Thursday 21 January 2010

Loom With A View (To A KIll)



I haven't watch Wanted since it's initial cinema release...although I can't fathom why as it's ultra-violent batshit fun from start to finish. It adapts prolific comic book scribe Mark Millar's tale of an everyday white collar office worker who discovers he has a destiny as an assassin employed by fate itself. It's the usual mythic structure of average guy with father issues who is pre-ordained to get trained up in the ways of killing people in cool ways...to fight evil.
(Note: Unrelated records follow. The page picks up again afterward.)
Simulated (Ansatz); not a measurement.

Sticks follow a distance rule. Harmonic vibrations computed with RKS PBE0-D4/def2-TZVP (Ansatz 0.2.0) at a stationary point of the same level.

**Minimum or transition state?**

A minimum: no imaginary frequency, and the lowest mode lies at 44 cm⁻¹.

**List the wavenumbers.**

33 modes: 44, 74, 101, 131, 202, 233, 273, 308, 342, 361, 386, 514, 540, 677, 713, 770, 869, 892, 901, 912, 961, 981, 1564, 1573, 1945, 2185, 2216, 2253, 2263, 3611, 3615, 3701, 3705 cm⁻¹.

The cast is amazing from the appropriately non-pretty boy looks of McAvoy (struggling with a yank accent, or is it just me?) to the elegant intensity of Jolie (in Tomb Raider action mode) to the devious classiness of Assassin boss, Morgan Freeman.

The real star, of course, is Russian import director Timur Bekmambetov, fresh off of the fantastic Daywatch and Nightwatch. Like Raimi, Jackson, Burton and Nevildine & Taylor...Bekmambetov is one of those rare breed that can think outside of the box; how he edits, where he places the camera...never being afraid to defy physics, reality and common sense in pursuit of a great shot. So gunmen can leap through a 50 storey window to the adjacent rooftop 100 feet away, can flip cars through 360 degrees whilst performing a gruesome hit and (in a truly astonishing sequence) trains can plunge thousands of feet down a near bottomless gorge...only to have the occupants still ready to scrap once more.

On the downside this has a touch of the "Hard Targets" about it. Like John Woo's debut there's a feeling that with a better understanding of the English language, a more sophisticated, less bullshity tone might have emerged (not the nutty Loom of Fate thing...more so the dialogue).
But it's only a minor gripe. Best of all is the "get a life" message that is the spine of the plot. How many of us end up in boring admin jobs when we want to be out there living the dream. Maybe a career in assassination isn't the answer but it sure looks pretty goddamn attractive as presented here.